Review: Eternal Sunshine of the Spotless Mind Soundtrack

Listening to the Eternal Sunshine of the Spotless Mind soundtrack echoes the experience of viewing this unique film; the 26 songs bring the listener in and out of the conscious and the dream/memory states presented in the movie.
Consisting of seventeen scores by Jon Brion — who also provided scores for Punch Drunk Love and Magnolia — as well as rock and pop tunes from classic and fresh artists alike, the latter generate a feeling of vitality and awareness while the scores keep calling the listener back into very powerful, sometimes erratic moments reminiscent of a sequence of flashbacks.
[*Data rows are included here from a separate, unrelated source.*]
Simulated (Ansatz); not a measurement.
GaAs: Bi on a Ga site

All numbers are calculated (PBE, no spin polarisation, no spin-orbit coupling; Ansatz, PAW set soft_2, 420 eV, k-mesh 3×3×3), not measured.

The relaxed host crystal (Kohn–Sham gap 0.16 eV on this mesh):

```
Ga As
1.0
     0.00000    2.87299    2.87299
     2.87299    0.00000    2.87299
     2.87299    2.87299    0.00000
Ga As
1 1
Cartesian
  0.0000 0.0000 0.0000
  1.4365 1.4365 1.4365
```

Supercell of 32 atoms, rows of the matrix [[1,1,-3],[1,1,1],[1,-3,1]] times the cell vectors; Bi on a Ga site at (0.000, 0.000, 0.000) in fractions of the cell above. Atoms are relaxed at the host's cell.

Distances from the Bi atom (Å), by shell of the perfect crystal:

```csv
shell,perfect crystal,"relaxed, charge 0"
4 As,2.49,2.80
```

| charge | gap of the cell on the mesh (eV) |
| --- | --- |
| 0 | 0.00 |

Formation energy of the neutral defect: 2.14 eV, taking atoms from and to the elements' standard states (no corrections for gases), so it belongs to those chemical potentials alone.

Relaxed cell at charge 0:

Tracks from E.L.O. (“Mr. Blue Sky”), The Polyphonic Spree (“Light and Day”/”It’s the Sun”), Lata Mangashkar (“Wada Na Tod”) and The Willowz (“Sometimes”) are vigorous and energetic. Beck’s cover of the Korgis’ “Everybody’s Gotta Learn Sometimes” recalls life lessons learned. The Willowz’s “I Wonder” contains a self-conscious message and culminates with the line “Please set me free” being repeated several times. The two Don Nelson songs are jazzy, footloose and fun.
Collectively, these songs reflect a certain sense of living in the moment that is so brightly depicted in the film during the scenes in which Jim Carrey and Kate Winslet are together and well connected. Many of these songs are also sunshine-themed or contain lyrics about the sun, connecting the music to the film even more so.
Jon Brion’s scores forge a momentum of eccentricity that is found in the film’s more abstract moments, the moments during which memories are the center of attention. Several play like old phonograph records or filmstrips (“Collecting Things” and “Phone Call”, for example). Others are haunting, sounding like frightening nursery rhymes, too-fast carousel rides, funeral processions, or chases that end in funhouses. Many repeat music found in other scores on the soundtrack, primarily tying back to the only Brion song with vocals, “Strings That Tie To You”. The final score of the ESOTSM soundtrack, “Elephant Parade”, strays from the tone of many of the others, and gives a feeling of starting over.
Because of its variety, the Eternal Sunshine of the Spotless Mind soundtrack bears in mind the bitter-sweetness of the film itself.